One Friday evening a little over two weeks ago, I decided to do a quick test ride of my road bicycle as part of getting ready for our much-anticipated vacation. As I approached our house, I misjudged a route, lost my balance and took a very hard fall, my left elbow crashing into the pavement. It hurt. A lot. A visit to the urgent care later revealed a broken bone in the joint.
But you know what my first and lingering reaction to all this was? Anger. I was furious at myself for having made an avoidable mistake. I had ruined our vacation plans! If only I had just gone in for dinner instead of getting on my bike. Why hadn’t I ridden a different way, or fallen in the other direction on grass? If only I could change the past! This should never have happened. It wasn’t fair!
Just as the evil emperor in Star Wars egged Luke on to give into his fury as he fought Darth Vader,the devil encourages anger. But what good does it really do us? Look at this passage in James:
My dear brothers and sisters, take note of this: Everyone should be quick to listen, slow to speak and slow to become angry, because human anger does not produce the righteousness that God desires (James 1:19-20 NIV).
The opposite of being slow to anger is being hot-tempered. Scripture associates a short fuse with the behavior of a fool, and warns us against befriending people who are easily angered (Proverbs 12:16, 22:24). With my broken elbow, what good would my anger do me? As much as I wished life came with an “undo” button, accidents happen. What was done was done, and now I had to choose my response.
Better we deal with life’s ups and downs in a godly way. What have you gotten angry about recently? We might get angry in response to fear (another emotion that’s not from God—see 2 Timothy 1:7). We can also get angry in the face of loss, as I did, when injury stole from me on several levels. Anger may rise up when someone offends us with their words or actions. Whatever the trigger, we can choose whether to become angry, and our choices reveal our level of maturity. The tantrums of the terrible twos, after all, should not be manifesting decades later.

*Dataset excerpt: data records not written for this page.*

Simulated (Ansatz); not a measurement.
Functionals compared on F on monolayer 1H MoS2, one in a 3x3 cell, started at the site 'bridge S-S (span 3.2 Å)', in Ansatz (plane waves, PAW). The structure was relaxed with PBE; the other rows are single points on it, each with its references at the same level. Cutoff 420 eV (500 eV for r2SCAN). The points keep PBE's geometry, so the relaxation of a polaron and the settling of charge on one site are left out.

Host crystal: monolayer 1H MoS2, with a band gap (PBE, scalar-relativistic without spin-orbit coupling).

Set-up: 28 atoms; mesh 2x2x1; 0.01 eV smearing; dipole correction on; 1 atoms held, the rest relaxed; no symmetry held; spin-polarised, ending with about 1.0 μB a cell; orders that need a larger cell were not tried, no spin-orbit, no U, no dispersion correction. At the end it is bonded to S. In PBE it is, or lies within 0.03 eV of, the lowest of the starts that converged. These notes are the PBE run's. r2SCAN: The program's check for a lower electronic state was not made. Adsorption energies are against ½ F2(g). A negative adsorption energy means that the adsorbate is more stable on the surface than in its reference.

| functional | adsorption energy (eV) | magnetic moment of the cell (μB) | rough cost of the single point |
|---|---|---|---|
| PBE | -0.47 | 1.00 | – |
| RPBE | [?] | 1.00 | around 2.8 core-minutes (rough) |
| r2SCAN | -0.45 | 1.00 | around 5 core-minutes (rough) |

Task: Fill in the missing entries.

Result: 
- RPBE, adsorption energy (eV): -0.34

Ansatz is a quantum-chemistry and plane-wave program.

The Word tells us that we need to guard our hearts. If we fail to exercise self-control, we’re like a city broken into and without walls (Proverbs 4:23, 25:28). On the other hand, “He who is slow to anger is better than the mighty, and he who rules his spirit, than he who captures a city“(Proverbs 16:32). Which one do you want to be, compromised or conquering?
When we recognize that the devil is the one constantly trying to break in, accuse, disturb, unsettle, and destabilize us, we can channel our anger away from circumstances, others, or ourselves, and instead focus our energy on resisting him (James 4:7, 1 Peter 5:9).